Leading members of the environmentalist Greens have expressed openness toward coalition talks with Merkel's conservative Christian Democrats. But some Greens are calling for a coalition with the SPD and Left Party.
At a postelection party conference in Berlin on Saturday, the Greens discussed possible partners in a future coalition government. While joining with the center-right CDU is considered unlikely, leading Greens called on their party colleagues to remain open to the idea of working with Chancellor Angela Merkel.
Winfried Kretschmann (pictured above left), the premier of the southern state of Baden-Württemberg, said that a grand coalition between the Social Democrats and Christian Democrats could jeopardize Germany's national efforts to transition to renewable energy and away from fossil fuels.

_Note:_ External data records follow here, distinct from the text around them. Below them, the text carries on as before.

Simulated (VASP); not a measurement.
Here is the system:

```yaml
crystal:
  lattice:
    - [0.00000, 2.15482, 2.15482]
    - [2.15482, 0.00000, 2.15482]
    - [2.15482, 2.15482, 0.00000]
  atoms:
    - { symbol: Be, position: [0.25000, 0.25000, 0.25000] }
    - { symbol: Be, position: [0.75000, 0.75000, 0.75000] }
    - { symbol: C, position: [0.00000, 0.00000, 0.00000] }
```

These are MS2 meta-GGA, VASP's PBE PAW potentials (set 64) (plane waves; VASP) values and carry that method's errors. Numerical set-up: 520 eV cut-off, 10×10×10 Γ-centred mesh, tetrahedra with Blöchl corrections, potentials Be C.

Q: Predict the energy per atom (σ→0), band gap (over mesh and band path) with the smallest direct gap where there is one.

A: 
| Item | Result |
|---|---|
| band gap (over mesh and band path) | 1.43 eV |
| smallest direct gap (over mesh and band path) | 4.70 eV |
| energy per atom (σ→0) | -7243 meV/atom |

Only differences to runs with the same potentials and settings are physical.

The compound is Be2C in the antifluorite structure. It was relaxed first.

Kretschmann - the first and only Green to lead a German state - said that the SPD and CDU would only look at energy policy in terms of the costs, and that they support coal. He called on his colleagues to seriously consider coalition talks with the CDU, even though the Greens have major differences with Merkel's party.
"We have to make it clear that we are ready to take on responsibility, even if it fails," Kretschmann said.
Call for left-wing coalition
Jürgen Trittin, the party's top candidate in the election, indicated that the Greens were prepared to negotiate with any of the parties represented in parliament.
Green chief Cem Özdemir (pictured above right) called for serious consideration of a coalition with the SPD and the Left party. However, both the Greens and the SPD have long considered a coalition with the Left party taboo, because of its deep internal divisions and economic policies.
After Chancellor Merkel's decisive win in last week's general elections, three coalition formations are numerically possible: CDU-SPD, CDU-Green, or SPD-Green-Left party.
A grand coalition between the CDU and SPD is widely considered the most realistic possibility. The SPD voted yesterday to enter coalition negotiations with the CDU, despite deep skepticism among the center-left party's base.
The Greens won just 8.4 percent of the vote last Sunday, two percentage points less than their 2009 result. Katrin Göring-Eckardt, who led the campaign along with Trittin, said the Greens focused too much on raising taxes.
"The people felt threatened and patronized by us, not enthused," Göring-Eckardt said, calling for the party to return to the environment "again as our central theme."
Trittin accepted responsibility for the election result. He said that the campaign overestimated voters' willingness to accept change and underestimated the amount of opposition to the Greens. Trittin has already resigned from his position as the party's parliamentary chief.